The Australian decision was notable for the candid discussion, in each of the six opinions in the High Court, of the issues of public and legal policy which the case was seen as presenting. None of the judges in the case – not one – pretended that the path to his decision could be found solely by the application of logic and past legal authority. None approached his conclusion only by a technique of “strict logic”, whether described as “high”, “low” or otherwise.[25] But how did contemporary judges in Australia, Britain and elsewhere come to invite debate about, and to participate in, candid discussion of issues of legal and public policy that may influence their decisions in particular cases? One reason for the change in the judicial method is the continuing impact that legal realists have had on judicial thinking in the common law world since the early twentieth century. The doyen of these writers in the United States was Roscoe Pound and in Australia, my teacher Julius Stone at one time also Professor of Law at Auckland University. Discoveries about the psychology of decision- making[26] and analysis of the inherent obscurities of language as the vehicle for legal ideas, have made contemporary judges much more understanding of the choices that they face in resolving the legal disputes that come before them. Denying the choices, inherent in verbal reasoning over social regulation, will not make the choices go away.
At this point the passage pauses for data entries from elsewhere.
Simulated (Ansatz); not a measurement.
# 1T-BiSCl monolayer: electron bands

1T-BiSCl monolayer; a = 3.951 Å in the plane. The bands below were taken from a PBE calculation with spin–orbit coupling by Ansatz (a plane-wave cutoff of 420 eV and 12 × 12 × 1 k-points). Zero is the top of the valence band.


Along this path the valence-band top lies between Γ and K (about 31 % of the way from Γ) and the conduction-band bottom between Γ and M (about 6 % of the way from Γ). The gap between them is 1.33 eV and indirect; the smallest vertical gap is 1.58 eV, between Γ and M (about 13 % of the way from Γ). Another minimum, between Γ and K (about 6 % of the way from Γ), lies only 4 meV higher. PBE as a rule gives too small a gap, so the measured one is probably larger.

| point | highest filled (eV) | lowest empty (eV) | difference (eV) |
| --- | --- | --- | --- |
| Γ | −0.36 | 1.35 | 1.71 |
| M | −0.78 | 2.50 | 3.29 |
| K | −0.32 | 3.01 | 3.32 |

What follows from this? Clearly, it would be wrong for a judge to set out in pursuit of a personal policy agenda and hang the law. Yet it would also be wrong, futile and naïve for a judge to pretend that the solutions to all of the complex problems of the law today, unresolved by incontestably clear and applicable texts, may be found in the application of nothing more than purely verbal reasoning and “strict logic” to words written by judges in earlier times about the different problems they then faced.[27] Without identifying the issues of legal principle and legal policy at stake, there is a real risk that the judge may stumble along from case to case in a confusion of ideas derived from a mechanical application of past authority without appropriate regard to the dynamics of the contemporary circumstances in which the rules of law must operate.[28] Better that judges should see contemporary problems, and decide them as they truly are.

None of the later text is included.